In many homes, Christmas is a time to celebrate with an expansive array of food — turkey or ham, perhaps, and much, much more. That's appropriate. It should be a joyful occasion.
For a sizable number of families in the Omaha area, though, such bounty isn't possible. These disadvantaged households struggle year-round to have an adequate supply of food on the table.
A survey by the U.S. Department of Agriculture indicates that about 32,000 of the 180,000 children in Douglas and Sarpy Counties live in households the USDA classifies as “food insecure.”
It's greatly encouraging, then, that the ConAgra Foods Foundation is spearheading an impressive collaborative effort to make a dent in the Omaha area's hunger problem and perhaps build a model program that other communities could follow.
Titled Child Hunger Ends Here, the initiative will target five key needs with the goal of reducing the number of food-insecure children in the Omaha area by 10 percent, about 3,000 boys and girls, over the next three years. That reduction would bring Omaha's hunger rate below the national average. The ConAgra Foods Foundation will devote $4 million to the effort.
The five key needs: child nutrition; food banks for emergency supply; the Supplemental Nutrition Assistance Program (the federal food stamp program); low-cost food; and budgeting skills.
The foundation has supported hunger-related efforts generously for years, donating some $60 million nationally over the past 20 years, but this new effort shows particular vision. It seeks to create a new hunger-fighting model with an emphasis on significant, achievable results.

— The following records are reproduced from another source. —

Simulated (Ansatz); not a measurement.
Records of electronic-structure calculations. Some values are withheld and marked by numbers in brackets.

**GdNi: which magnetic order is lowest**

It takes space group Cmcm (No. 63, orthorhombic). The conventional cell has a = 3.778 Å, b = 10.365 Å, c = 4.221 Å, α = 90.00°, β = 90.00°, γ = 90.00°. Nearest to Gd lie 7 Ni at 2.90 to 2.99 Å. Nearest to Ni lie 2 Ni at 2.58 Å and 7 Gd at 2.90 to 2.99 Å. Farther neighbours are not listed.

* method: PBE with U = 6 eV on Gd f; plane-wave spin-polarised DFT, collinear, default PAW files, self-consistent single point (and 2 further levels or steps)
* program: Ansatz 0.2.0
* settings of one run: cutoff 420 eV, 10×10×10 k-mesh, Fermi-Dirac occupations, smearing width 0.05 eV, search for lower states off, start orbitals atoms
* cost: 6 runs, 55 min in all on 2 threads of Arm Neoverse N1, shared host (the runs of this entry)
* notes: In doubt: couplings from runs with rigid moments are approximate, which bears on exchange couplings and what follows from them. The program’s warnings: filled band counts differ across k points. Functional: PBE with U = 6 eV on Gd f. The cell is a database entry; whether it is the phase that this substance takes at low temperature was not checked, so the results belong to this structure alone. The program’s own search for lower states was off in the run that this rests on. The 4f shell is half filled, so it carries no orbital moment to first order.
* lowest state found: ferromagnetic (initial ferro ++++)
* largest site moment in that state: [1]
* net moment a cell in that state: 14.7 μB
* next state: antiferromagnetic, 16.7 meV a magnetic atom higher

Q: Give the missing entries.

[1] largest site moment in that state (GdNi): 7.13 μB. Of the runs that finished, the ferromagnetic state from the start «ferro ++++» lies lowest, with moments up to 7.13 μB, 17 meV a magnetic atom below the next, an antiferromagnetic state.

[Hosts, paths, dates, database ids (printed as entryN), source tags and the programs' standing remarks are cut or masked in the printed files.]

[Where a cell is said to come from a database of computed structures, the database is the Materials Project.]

The plan for Child Hunger Ends Here is smart and focused. The campaign targets a goal (the 10 percent reduction over three years) that's specific and measurable. It seeks to create a model that can produce sustained long-term improvements and be duplicated in other cities.
To address the key needs, this research-backed initiative is drawing on the expertise of respected local organizations:
>> Omaha Public Schools will work to boost the number of Grab-N-Go breakfasts that children can carry right to the classroom. Hunger-Free Heartland and Food Bank for the Heartland will aim to increase the number of after-school and summer feeding sites and help more eligible families enroll in SNAP.
>> Three food pantries — Heartland Hope Mission, Heart Ministry Center and Together Inc. — will help clients with needs relating to food, clothing and job training.
>> Creighton Financial Hope Collaborative will help disadvantaged adults learn budgeting skills.
>> The Omaha-based Gretchen Swanson Center for Nutrition will measure the impact of the five investment areas. The center's findings will identify adjustments so that the initiative's effectiveness can be maximized for the long term.
>> United Way of the Midlands will partner with ConAgra Foods on assessments that will lead to grants for the initiative's second year.
Gary Rodkin, CEO of ConAgra Foods, visited Kellom Elementary School in north Omaha last week for the kickoff of this new campaign.
Ninety-three percent of Kellom's students are eligible for free or reduced-cost meals. For the OPS student population as a whole, the figure is 75 percent.
“We are extremely excited and enthusiastic about the opportunity for Omaha to lead the nation in reducing food insecurity,” Rodkin said.
Mark Evans, superintendent of Omaha Public Schools, also attended the kickoff. The collaborative nature of the initiative is crucial, he explained: “This is a special community partnership. We greatly appreciate the team effort.”
Working together as a team, Omahans indeed have a vital opportunity to make a lasting difference in the lives of disadvantaged adults and children. That's a spirit of caring fitting for the holiday season — and the rest of the year, too.